Explore how to enable Istio sidecar on charm pods
ca-scribner opened this issue · 11 comments
Context
To support improved network isolation of Charmed Kubeflow components, investigate how we can attach an istio sidecar to charm pods.
What needs to get done
Definition of Done
- a prototype implementation (spec or working example) that demonstrates how to deploy charms with istio sidecars
Thank you for reporting us your feedback!
The internal ticket has been created: https://warthogs.atlassian.net/browse/KF-5166.
This message was autogenerated
@kimwnasptd suggested doing something similar to observability does here with resource limits. iiuc, in that case each charm that wanted an istio sidecar would modify its own Juju-created StatefulSet to add the istio sidecar annotation, which would trigger a redeploy of the underlying charm(/workload) pod.
Some outstanding questions on this are:
- can you change a
StatefulSet
's pod annotations? I think yes, base on this - changing annotations triggers a rolling restart update that will kill the currently running charm pod (eg: the pod that asked for the annotation change). Is that a problem? It means the charm will be killed at some future time (maybe mid-execution, maybe after full execution). Has o11y had issues with this?
- will Juju overwrite this annotation later? What event hooks do we need to subscribe to to protect us from intervention by Juju?
- if a charm pod modifies itself to add istio, there is a period where the charm pod does not yet have an istio sidecar. Will this cause issues?

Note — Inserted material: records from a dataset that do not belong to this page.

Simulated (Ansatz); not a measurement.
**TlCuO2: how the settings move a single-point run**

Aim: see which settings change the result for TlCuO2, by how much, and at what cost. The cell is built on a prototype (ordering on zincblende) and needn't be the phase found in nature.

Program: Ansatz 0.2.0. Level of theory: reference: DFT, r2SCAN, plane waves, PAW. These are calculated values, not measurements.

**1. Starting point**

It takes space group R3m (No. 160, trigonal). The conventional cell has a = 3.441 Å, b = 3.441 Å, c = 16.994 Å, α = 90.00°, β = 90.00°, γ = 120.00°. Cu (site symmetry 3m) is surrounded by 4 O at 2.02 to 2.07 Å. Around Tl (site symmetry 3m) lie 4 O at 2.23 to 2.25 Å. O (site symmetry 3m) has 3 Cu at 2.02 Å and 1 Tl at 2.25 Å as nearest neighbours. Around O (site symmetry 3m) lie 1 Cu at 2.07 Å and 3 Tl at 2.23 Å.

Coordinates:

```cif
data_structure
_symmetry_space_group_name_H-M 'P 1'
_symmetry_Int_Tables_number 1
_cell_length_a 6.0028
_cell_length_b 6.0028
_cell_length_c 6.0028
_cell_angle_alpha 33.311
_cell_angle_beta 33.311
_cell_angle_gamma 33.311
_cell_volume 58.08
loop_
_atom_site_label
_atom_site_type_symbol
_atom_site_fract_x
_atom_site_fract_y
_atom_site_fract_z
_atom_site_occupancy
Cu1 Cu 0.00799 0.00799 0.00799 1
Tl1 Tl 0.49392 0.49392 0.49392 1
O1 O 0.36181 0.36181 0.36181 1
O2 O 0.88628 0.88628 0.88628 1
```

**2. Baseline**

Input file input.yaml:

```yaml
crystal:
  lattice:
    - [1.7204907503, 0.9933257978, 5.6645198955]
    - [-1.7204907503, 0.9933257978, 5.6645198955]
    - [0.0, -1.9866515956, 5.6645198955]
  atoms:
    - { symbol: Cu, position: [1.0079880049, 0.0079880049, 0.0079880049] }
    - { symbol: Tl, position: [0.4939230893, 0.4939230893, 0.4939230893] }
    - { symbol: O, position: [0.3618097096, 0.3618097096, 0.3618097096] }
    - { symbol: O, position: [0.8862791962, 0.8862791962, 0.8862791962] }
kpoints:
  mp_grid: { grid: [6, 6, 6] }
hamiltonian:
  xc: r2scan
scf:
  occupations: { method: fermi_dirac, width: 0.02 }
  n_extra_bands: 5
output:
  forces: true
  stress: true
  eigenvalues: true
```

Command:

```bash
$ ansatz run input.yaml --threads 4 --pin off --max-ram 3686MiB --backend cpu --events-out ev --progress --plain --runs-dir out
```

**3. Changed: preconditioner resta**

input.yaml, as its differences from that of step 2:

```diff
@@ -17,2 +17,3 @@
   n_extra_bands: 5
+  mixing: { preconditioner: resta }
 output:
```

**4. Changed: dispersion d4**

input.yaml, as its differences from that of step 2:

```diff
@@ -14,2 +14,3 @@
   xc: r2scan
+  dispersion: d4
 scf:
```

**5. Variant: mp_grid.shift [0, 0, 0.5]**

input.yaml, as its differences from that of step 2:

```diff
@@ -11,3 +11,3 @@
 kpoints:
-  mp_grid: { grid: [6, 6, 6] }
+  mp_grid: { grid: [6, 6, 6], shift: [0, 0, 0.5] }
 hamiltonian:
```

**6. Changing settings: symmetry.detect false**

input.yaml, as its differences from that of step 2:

edit: by annotations, I think we mean labels
What about other possible solutions? Maybe:
- (added just so its easy to refer to later) using the above suggestion of a charm modifying its own statefulset to add the injection label
- can we tell Juju to set annotations at deploy time, maybe via constraints or config?
- can we instead use the namespace-level istio injection? Setting the label
istio-injection=enabled
on a namespace (eg:namespace/kubeflow
) means all new pods in that namespace will have an istio sidecar injected- this would mean ALL pods in the namespace get sidecars. Would this mess with the model controller? The model controller would exist before the label was set, but if it was killed and needed to restart it would now have a sidecar. Maybe we could block this somehow (could add a
do-not-inject
label on the model operator, if that was configurable - or at least an "allow all" policy on the model operator so it isn't blocked from doing its job)?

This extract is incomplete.